Parameters Reference
Detailed explanation of all generation parameters for LTX-2.
Table of contents
- Model
- Resolution
- Frames
- Quality Settings
- Seed
- Image-to-Video Settings
- Prompts
- Presets
- Audio Settings
- Performance Notes
Model
The app uses LTX-2 Unified running on MLX (Apple’s machine learning framework).
| Model | Parameters | Size | Pipeline |
|---|---|---|---|
| LTX-2 Unified | 19B | ~42GB | 2-stage + audio |
The 2-stage pipeline:
- Stage 1: Generate at half resolution
- Stage 2: Upsample and refine to full resolution
- Audio: Synchronized audio generated alongside video
Resolution
Width & Height
Controls the dimensions of the generated video in pixels.

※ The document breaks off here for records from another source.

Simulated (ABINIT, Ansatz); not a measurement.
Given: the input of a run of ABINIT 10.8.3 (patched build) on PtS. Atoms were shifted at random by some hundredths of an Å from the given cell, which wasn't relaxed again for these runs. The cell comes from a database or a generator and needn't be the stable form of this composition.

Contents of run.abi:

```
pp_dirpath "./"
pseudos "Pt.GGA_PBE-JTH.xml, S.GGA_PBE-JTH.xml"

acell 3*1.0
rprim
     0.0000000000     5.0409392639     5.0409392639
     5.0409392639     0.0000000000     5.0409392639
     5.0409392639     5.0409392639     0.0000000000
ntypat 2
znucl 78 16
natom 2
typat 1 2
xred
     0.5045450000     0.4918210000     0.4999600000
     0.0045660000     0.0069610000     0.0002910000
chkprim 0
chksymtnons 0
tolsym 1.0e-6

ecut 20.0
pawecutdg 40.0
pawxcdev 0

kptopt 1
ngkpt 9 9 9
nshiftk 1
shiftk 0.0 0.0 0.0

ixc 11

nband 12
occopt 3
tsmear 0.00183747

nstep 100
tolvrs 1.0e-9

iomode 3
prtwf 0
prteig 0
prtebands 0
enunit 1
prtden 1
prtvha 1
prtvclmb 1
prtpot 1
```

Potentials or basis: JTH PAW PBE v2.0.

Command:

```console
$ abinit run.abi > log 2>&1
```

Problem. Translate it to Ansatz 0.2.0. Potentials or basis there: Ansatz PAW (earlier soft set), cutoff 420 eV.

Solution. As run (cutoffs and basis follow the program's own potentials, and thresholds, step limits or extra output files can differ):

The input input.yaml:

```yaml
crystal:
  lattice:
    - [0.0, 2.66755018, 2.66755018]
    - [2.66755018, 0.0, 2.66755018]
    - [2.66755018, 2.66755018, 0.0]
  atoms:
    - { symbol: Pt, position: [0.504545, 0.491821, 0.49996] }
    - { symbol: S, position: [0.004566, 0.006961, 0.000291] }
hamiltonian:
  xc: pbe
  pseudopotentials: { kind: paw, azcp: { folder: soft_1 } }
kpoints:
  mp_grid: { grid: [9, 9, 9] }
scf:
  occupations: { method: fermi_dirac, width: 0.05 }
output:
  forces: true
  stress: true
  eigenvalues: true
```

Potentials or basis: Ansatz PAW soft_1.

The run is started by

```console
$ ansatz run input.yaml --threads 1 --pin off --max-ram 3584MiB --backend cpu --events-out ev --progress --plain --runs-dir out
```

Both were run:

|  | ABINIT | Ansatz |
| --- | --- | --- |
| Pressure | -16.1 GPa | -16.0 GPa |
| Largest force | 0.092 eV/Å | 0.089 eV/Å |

| Setting | Range | Default |
|---|---|---|
| Width | 320-1024 | 512 |
| Height | 320-768 | 320 |
Tips:
- Both dimensions should be divisible by 64 for best results
- Higher resolutions require more memory and time
- Start with smaller sizes (512x320) for testing
Common Aspect Ratios
| Aspect | Width × Height | Use Case |
|---|---|---|
| 16:10 | 512×320, 640×400, 768×480 | Standard |
| 16:9 | 768×432, 1024×576 | Widescreen |
| 9:16 | 384×640, 432×768 | Portrait/Mobile |
| 1:1 | 512×512 | Social media |
| 2.4:1 | 768×320 | Cinematic |
Frames
Number of Frames
Total frames to generate. More frames = longer video.
| Setting | Range | Default |
|---|---|---|
| Frames | 17-257 | 49 |
Frames are automatically adjusted to be 8n+1 (9, 17, 25, 33, 41, 49… 121, etc.) as required by the model.
Duration calculation:
Duration (seconds) = Frames ÷ FPS
Examples at 24 FPS:
- 49 frames = ~2 seconds
- 97 frames = ~4 seconds
- 121 frames = ~5 seconds
FPS (Frames Per Second)
Playback speed of the generated video.
| Setting | Range | Default |
|---|---|---|
| FPS | 12-30 | 24 |
Tips:
- 24 FPS: Cinematic feel
- 30 FPS: Smooth motion
- 12 FPS: Animation style
Quality Settings
Inference Steps
Number of denoising steps per stage.
| Setting | Range | Default |
|---|---|---|
| Steps | 8-50 | 28 |
The LTX-2 Unified model uses a fixed sigma schedule. More steps provide diminishing returns after ~30.
Guidance Scale
How closely the model follows your prompt (CFG - Classifier-Free Guidance).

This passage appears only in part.